Let’s establish an axiom of competition right off the bat; no one likes losing. Sure there are some people who “don’t mind” or “it doesn’t bother them” to lose. But no one likes it. That being said, if there is an emotion stronger than hate, it might begin to describe my feelings towards losing. And I do mean losing anything whether it’s chess or Hungry-Hungry Hippo. The other day my 4-year-old beat me at Wii Bowling. I put her on restriction for 12 years.
Once I was clowning around playing my dad in a casual game of chess. I always talk trash to him because he hasn’t beaten me in about 15 years. He was down 2 minor pieces to me, I was easily winning. So I started watching the Three Stooges instead of paying attention to the game.
I look down and see that he hung a Rook with his last move and confidently snatched it. My dad said, “you’re joking right?” I looked back at the board and realized I left my back rank wide open and he thundered down with a checkmate. I about flipped the table over and then turned into the Incredible Hulk right then and there.
I tell the following stories frequently but they bear repeating.
Weaksquare’s 3 Worst Chess Losses
#3 – An Easy Win Goes Wrong
I did some home preparation against the Najdorf Sicilian as white and found some excellent attacking lines that involved a piece sacrifice. My very next game my opponent plays the Najdorf and I execute a pretty stunning piece sacrifice on move 9. My opponent was in a completely and totally locked position and had nothing but land mines all around him. Within 6 moves I had gone from down a piece to up a piece! I was easily winning.
I played the next 15 moves or so on auto-pilot. Every move I made was preceded with the thought, “I wish he would just resign”. A quick lapse in thinking and I dropped in entire rook. Now I was simply losing. I resigned four moves later.
Rage does not even come close to describing how I felt. I could have ripped a manhole cover in half. I left and went out and found a midget to beat up and it made me feel better.
#2 – The Four Move Wonder
I had been having an amazing tournament. I had 3.5 points out of 4, all against stronger opponents. It was round 5 and I was playing an expert and former state champion. I had psyched myself up several hours before the game telling myself that I was taking down my first expert player today. The game was on board 1, being broadcast live on the Internet!
I lost in four moves. This time I was not sent into a frenzied rage, but it was honestly one of the most horribly embarrassing moments of my life. I was playing black. In case you were wondering, 1.c4 e5 2. Nc3 f5 3. e4!? fxe4?? 4. Qh5+! Devastating.

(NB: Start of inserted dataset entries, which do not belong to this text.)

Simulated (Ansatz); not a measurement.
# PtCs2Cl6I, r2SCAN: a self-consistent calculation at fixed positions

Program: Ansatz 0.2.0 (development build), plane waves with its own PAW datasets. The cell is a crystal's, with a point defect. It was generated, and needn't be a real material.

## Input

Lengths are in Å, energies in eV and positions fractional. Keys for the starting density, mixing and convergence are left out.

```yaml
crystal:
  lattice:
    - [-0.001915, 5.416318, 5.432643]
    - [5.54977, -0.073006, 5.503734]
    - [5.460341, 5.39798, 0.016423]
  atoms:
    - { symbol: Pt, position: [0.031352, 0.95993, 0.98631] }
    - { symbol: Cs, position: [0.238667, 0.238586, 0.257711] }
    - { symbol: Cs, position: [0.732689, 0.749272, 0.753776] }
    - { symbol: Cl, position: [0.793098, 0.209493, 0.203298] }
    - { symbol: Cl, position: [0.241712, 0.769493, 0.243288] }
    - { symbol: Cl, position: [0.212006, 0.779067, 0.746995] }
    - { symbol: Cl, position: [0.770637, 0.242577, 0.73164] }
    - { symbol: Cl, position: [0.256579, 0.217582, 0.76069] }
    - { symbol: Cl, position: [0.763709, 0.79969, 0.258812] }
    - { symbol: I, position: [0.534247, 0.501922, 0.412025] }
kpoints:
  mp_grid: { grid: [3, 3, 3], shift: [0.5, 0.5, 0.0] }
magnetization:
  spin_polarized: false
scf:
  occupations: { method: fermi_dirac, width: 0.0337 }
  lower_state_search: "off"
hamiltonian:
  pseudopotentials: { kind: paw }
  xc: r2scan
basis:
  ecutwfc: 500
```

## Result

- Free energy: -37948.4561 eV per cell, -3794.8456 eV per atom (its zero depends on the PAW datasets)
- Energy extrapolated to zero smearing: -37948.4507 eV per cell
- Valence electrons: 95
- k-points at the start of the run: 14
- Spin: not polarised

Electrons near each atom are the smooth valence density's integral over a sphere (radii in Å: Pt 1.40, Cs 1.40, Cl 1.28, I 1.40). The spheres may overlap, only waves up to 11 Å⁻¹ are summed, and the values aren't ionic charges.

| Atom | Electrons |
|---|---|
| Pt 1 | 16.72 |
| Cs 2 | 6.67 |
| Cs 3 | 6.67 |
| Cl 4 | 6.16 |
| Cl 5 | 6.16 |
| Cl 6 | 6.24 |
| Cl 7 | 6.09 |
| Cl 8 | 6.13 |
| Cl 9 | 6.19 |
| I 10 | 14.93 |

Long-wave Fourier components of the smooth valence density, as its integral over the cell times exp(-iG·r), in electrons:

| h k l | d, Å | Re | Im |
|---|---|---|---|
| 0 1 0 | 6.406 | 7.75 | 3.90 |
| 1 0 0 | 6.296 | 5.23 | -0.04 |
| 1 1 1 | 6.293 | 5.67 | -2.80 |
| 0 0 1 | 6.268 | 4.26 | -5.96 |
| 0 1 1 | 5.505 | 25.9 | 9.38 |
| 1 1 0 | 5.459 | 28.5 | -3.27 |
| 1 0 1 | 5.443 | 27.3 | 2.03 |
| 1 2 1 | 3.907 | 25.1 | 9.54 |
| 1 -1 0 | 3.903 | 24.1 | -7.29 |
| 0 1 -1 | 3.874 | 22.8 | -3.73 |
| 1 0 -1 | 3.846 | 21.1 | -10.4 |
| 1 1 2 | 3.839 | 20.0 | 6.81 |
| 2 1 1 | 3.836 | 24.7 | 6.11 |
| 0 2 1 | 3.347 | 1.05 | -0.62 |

#1 – Miniature from a miniature.
As awful as #2 sounds, try getting checkmated in 9 moves by a 10-year-old. See how that does your ego. We were playing in a team tournament and I was fairly new to chess playing on board 3 for my team. I was steadily improving and playing a half-pint about 300 points below my rating. Again, I was playing black. About 6 moves in my teammate from board 1 comes over and looks at my board. I make eye contact with him and he starts shaking his head at me.
I looked at him with a rather puzzled look. Little did I know I was going to get mated in 3 moves, but he saw it coming. I was so embarrassed I wanted to cry. I was so angry I wanted to punch a hole in a brick wall.
1.e4 e5 2. Nc3 Nc6 3.d4 exd4 4. Bc4 Bb4+?! 5.c3 dxc3 6.bxc3 Be7? 7. Qd5! d6? 8. Qxh7+ Kd7 9. Be6#
What is the point of me sharing these stories? Each of these experiences gave me the opportunity to close up shop and quit. Or worse yet, forget they ever happened and keep playing the way I always have.
But, I didn’t do that. Each experience gave me valuable, irreplaceable lessons about competition and the game of chess. I took each of these losses and learned from them, greatly. After each devastating loss my rating surged forward. Why? Because these losses conferred hard lessons that I would never forget because they hurt so badly.
Losing sucks, but failing to get the important lesson from the loss is nothing short of a tragedy. Growth can only come from failure.
I’d be willing to bet you Garry Kasparov has 100 similar stories he could share. Did you know Babe Ruth struckout 1,330 times in his baseball career? Do you know how many times I’ve struck out in Major League games? Zero! Am I a better baseball player than Babe Ruth because I have no strikeouts? I think you get my point. Could Ruth gotten 714 home runs without striking out over 1,000 times? Not likely. Achievement is not winning 100% of the time, achievement is learning from losses to make you a tougher competitor.
Loss is to be expected. It happens. So have a plan to deal with losses in a healthy way that will contribute to your continued success.
WeakSquare's 7 Rules for Handling a Loss
1. Go over the game with your opponent. You cannot get inside your opponents head during the game, but you sure can afterwards. Ask her what she was thinking at key moments, what her plans were, why she did or did not do something you expected at this point. Getting commentary from an equal or greater opponent is like having a free personalized lesson! Also remember that talking with your opponent, forming relationships, and being polite is within the true spirit of the game.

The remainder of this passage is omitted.